The Open Markets Institute Applauds Worker Ric Davidson and Legal Team for Stepping Up to Defend the Federal Non-Compete Ban
The Open Markets Institute today commended Texas-based worker Ric Davidson, his counsel at Gustafson Gluek, Burns Charest, and Towards Justice for stepping in to defend the Federal Trade Commission’s landmark ban on non-compete clauses—an essential policy to protect workers’ freedom to change jobs and start new businesses.
In April 2024, after years of research and public engagement, the FTC issued a rule banning non-compete clauses nationwide. These contracts currently restrict approximately 30 million workers in the United States—preventing nurses, physicians, engineers, restaurant cooks, security guards, and countless others from seeking better pay and working conditions or applying their skills in new ventures. The FTC found that non-competes suppress wages, stifle entrepreneurship, and weaken innovation and local economies.
Corporate interests quickly sued to block the rule, and in August 2024 a federal judge in Texas put the ban on hold nationwide. While the FTC initially appealed this decision and secured a favorable ruling in a parallel case in Pennsylvania, FTC Chairman Andrew Ferguson abruptly abandoned the defense of the rule last month—after promising in January to deliver a “golden age” for American workers.
For more background on this reversal, see a recent op-ed by Open Markets Legal Director Sandeep Vaheesan and former FTC Commissioner Alvaro Bedoya.
Now, Davidson and his legal team are seeking to intervene to defend the rule in court. Their effort aims not only to free Davidson from an unfair non-compete imposed by his former employer, but to protect the rights of millions of Americans who remain unable to fully use their skills because of these coercive and anticompetitive restrictions.
"We are pleased to help represent Mr. Davidson and are hopeful that he will get his day in court to help resurrect the ban on non-compete agreements which are restricting the economic freedoms of thousands of workers in the United States” said Dan Hedlund at Gustafson Gluek.
"The FTC has abandoned millions of Americans, just like Ric Davidson, who want only the freedom to live out the promise of the American Dream: the right to make a living through their work," said Rachel Dempsey, Associate Director at Towards Justice. "We are deeply grateful to Mr. Davidson for stepping up where the government has failed to take over the fight for American workers."
“The stakes could not be higher,” said Sandeep Vaheesan, legal director at the Open Markets Institute. “If corporate trade associations succeed in striking down the non-compete ban, they will lock millions of Americans in place—denying them the ability to pursue better jobs and denying communities the new businesses and innovation that come when workers are free. Ric Davidson is standing up for himself, but he is also standing up for the entire workforce.”

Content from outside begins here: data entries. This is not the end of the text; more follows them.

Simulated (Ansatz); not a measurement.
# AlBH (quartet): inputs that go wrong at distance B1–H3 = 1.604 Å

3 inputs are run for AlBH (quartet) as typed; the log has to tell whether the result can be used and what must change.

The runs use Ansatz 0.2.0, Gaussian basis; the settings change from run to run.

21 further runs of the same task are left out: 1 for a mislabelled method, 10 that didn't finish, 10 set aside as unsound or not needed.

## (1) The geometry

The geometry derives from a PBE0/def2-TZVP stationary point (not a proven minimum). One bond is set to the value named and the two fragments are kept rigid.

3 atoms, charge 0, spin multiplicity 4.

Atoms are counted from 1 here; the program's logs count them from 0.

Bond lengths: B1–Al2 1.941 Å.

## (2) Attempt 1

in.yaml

The Open Markets Institute has been leading the fight to abolish non-compete clauses for nearly a decade. In 2019, Open Markets organized and filed a petition urging the FTC to ban these clauses nationwide. Since then, the organization has mobilized labor unions, worker advocates, and small business leaders, and submitted expert legal and economic briefs supporting the FTC’s authority to protect workers’ economic liberty.
Open Markets believes that the law and evidence overwhelmingly support the FTC’s rule—and applauds Davidson’s intervention as a critical step to ensure the promise of worker freedom is not undone by corporate power.